On Easter Monday 1916 one of the most important events in the long, tortuous history of Ireland took place. The event, so shocking and bold, is still debated and analysed until this very day. This is a personal tribute to that handful of dreamers and visionaries, the brave men and women of Ireland, the poet and the grocer, the tobacconist and the piper, the counter clerk and the Countess, the union man and the sculptor, the wives and girlfriends and the countless other ordinary individuals, who, 105 years ago, against the advice and clarion calls from the mainstream, against the advice of some within their own ranks, against the advice of the church of Rome and with full knowledge and acceptance of the possibility of failure, excommunication and certain death, still made the hard decision to stand on the edge of the cliff and together, take that fateful step out into the vast, unknown void. To each and every one of them we owe our respect and gratitude. We should always remember that each one of them, both collectively and individually, did the best they could with what little was available to them at that time. If more had been available, I feel sure that they could and would have done so much more.
"As down the glen one Easter morn, to a city fair rode I..."
If you were one of the inquisitive onlookers in Dublin on a remarkable day in April 1916, and if you were close enough, you couldn’t fail to see the lone figure, silhouetted by the light of the still raging pyre that was once the splendid edifice, the General Post Office. There, between two of the large, bullet shattered, Ionic columns that supported the Greco/Roman pediment above the entrance, his broad brimmed fedora set at an angle over his brow, his greatcoat, dusty, torn, and bloodstained, right there stood a poet. You would be forgiven if you were not aware that the poet was about to complete his final stanza and immortalize a centuries old dream. If you looked closer still you would have been struck by the fact that although gaunt, disheveled, and shell-shocked, the poet’s eyes still shone with the fierce brilliance of determination.
Adjusting his hat, and straightening his holster, he looked across the rubble strewn street and focused on the imposing figure of the Admiral, high atop the tall, granite pillar. ‘Ah. Horatio, I fear I’ll be joining you soon.’
Then turning, he let his thoughts linger for the last time on the memory of the ancient warrior, Cu Chulainn, one of the poet’s mythical Irish heroes and source of inspiration. Cu Chulainn, who in his final battle was tied to a pillar, at his own request, slumped in mortal agony, his head hung in glorious defeat, the shield falling from his grasp, yet still, his sword is clutched tightly in his right hand. A raven, with talons gripping the flesh on his shoulder, mirrored the poets deepening sense of foreboding.
‘The hounds have cornered me too, Setanta.’

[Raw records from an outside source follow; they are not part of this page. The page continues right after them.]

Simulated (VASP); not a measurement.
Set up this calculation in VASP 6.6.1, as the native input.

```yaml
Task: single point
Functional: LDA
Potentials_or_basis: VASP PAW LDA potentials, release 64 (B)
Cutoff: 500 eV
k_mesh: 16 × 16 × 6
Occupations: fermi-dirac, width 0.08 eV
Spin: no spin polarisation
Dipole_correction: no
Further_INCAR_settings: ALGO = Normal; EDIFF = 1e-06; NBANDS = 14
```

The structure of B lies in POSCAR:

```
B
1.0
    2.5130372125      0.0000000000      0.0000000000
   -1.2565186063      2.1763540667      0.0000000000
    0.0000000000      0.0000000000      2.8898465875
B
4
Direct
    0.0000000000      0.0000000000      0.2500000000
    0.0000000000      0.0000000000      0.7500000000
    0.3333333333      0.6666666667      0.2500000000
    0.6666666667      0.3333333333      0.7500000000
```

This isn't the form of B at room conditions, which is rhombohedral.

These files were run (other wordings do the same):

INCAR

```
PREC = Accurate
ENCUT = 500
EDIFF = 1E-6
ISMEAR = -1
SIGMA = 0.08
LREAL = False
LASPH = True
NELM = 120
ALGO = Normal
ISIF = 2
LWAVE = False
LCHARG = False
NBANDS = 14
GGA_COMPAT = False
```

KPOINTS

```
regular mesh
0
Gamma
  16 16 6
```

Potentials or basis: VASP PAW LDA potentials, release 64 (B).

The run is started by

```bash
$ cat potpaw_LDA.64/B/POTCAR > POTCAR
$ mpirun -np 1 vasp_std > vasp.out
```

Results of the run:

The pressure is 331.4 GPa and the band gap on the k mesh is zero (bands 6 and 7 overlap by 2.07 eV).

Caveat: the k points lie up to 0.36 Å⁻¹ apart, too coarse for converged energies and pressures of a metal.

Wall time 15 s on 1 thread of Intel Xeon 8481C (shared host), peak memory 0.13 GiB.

Turning toward the street once more, he scanned the faces of the assembled throng. How many of them will remember. "Will they one day understand that we did it for them? Or will they simply forget?" Then began the lonely walk to the barricade at Moore Street, nurse O'Farrell in step. Angry locals, some of whom he knew in his other life as a teacher and barrister, threw stones, spat at him and taunted him with shouts of, “Bloody rebel! Traitor! Fenian bastard! Shoot him! Shoot them all!” The soldiers forming the cordon, their bayonets fixed, stared at him with unbridled, snarling contempt. He waited calmly for the uproar to subside, then, when it was silent, the poet stepped forward, removed his Sam Browne belt and holster and handed them to the British officer.
If you happened to be there six days earlier, on Easter Monday, you would have observed the same poet standing on the same spot, the marble columns, gleaming in the noonday sun, forming a perfect frame around him. You would have seen that his uniform was clean and neatly pressed the night before. His long greatcoat, with the sunlight reflecting off the two rows of brass buttons, dazzled the spectators, and forced those nearest him to shade their eyes. His revolver, holstered on a broad belt around his slim waist, was loaded and tested. You would have been mesmerized by the look in his eyes as they flashed with fervor in the knowledge that he was about to make history.
In his right hand he held a rolled up parchment, his nation’s destiny. Stepping forward, he opened the document and began to read. If you were still there and listened, really listened, you would have been awed by the poet’s passion and conviction. The poet’s name was Patrick Henry Pearse and what he dared to read was the “Proclamation of the Irish Republic.” At four minutes past noon on Easter Monday 1916, in a steady, forceful voice, and calling on his ancestors for courage and strength, he proclaimed, once, and for all time, freedom for his country and its people.
And thus it began, and the terrible beauty was born...
From "The Journey: A Nomad Reflects."